Couple of days ago, Y and his family left Boulder, not temporarily, but permanently. On the night I got a phone call from him because he needed to get rid of his old bookshelves, I thought he already left the town we started getting familiar together. He told me if I could get the bookshelves before he decided to throw it away, and I accepted with other things that are useless for him anymore. We carried all the things together from his house to my home, which were just 2 minutes away each other. After carrying the heavy things, he asked me to shake hands, which is usually performed when people meet a monumental moment and want to “carve” it. At the time we met around about 11 pm, the handshaking meant say goodbye, forever or not.
He was my former roommate. No, he was not a roommate. When I started a new life here in Boulder four years ago, and struggled in a math review session that is normally given for two weeks in summer as a preliminary course for a upcoming economics graduate student, he arrived the town after the short coursework already finished its first week. He suddenly changed his school from North Carolina to Colorado, and needed a place to stay until finding a real house to live with his family. I was asked to offer a room for him, and accepted it. We lived for about 15 days. I slept in living room after giving my bedroom to him, because I though he was 10 years older than me so that begin nice to the old guy is ultimately required for the Korean younger. Since we were not intended to sleep together in one bed, we had to borrow a small, old, and shabby bed from the other Korean neighbor. We carried the heavy thing together. The 15 days must be modicum, or miserable part of our four years life in Boulder. But it was the only time I spent with the other Korean guy in this town. I live with three roommates for one year in Louisville in my second academic year, even with one Korean, but it was not a real “living together” thing to me.

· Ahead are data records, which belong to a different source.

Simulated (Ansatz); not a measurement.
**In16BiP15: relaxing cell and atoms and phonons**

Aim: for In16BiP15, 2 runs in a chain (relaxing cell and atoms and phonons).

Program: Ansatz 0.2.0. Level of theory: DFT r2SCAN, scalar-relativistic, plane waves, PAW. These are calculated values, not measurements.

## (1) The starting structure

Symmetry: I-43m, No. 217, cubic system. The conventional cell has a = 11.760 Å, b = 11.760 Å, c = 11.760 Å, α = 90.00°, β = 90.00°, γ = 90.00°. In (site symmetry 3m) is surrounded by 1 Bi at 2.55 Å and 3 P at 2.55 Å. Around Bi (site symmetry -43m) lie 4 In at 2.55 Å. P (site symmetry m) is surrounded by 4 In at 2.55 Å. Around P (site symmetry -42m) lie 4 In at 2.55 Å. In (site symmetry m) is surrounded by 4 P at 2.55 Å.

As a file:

Y is the only Korean male graduate student (Oh, he is not a student anymore. He is a doctor right now) whom I have liked since arriving here. I do not like Korean community in this small town. They crave to talk about the other one badly, and feel happy with successful behind-talking. He does not. They do not understand how they fail to reach the original goal they had aimed and what to do at each step. So they fail permanently. He does know the things. That’s why he finished his doctoral career in four years which are even designed for five years normally. They always try to make a illusion about themselves so that they pretend to be great, while the fact does work with the desire. He always tells true status where he is and always concentrate on his family. There are the other many things explaining differences between “them” and him.
Carrying heavy things together might be the only thing we did at the same level. He has been a great mentor for my academic life. He worked at a company for many years, and used the experience to help me out and to make me convinced what I should do for the higher level. He has been great friend of chattering as well. When we started to talk at a coffee shop or an any place, it took several hours. He gave me a joy of talking in Korean.
I will miss him. I may have to finish my doctoral program in a year, and even when I go to Seoul this summer I will be able to meet him at a conference that we will be attending for the presentation. But his departure reminds me many things. These are not a simple nostalgia, or a grief of having to say goodbye. But these are, maybe, complicated thoughts on a person who already progressed the way that I want to go, and have to go. He is a tremendous 선배 of 인생. I thank him.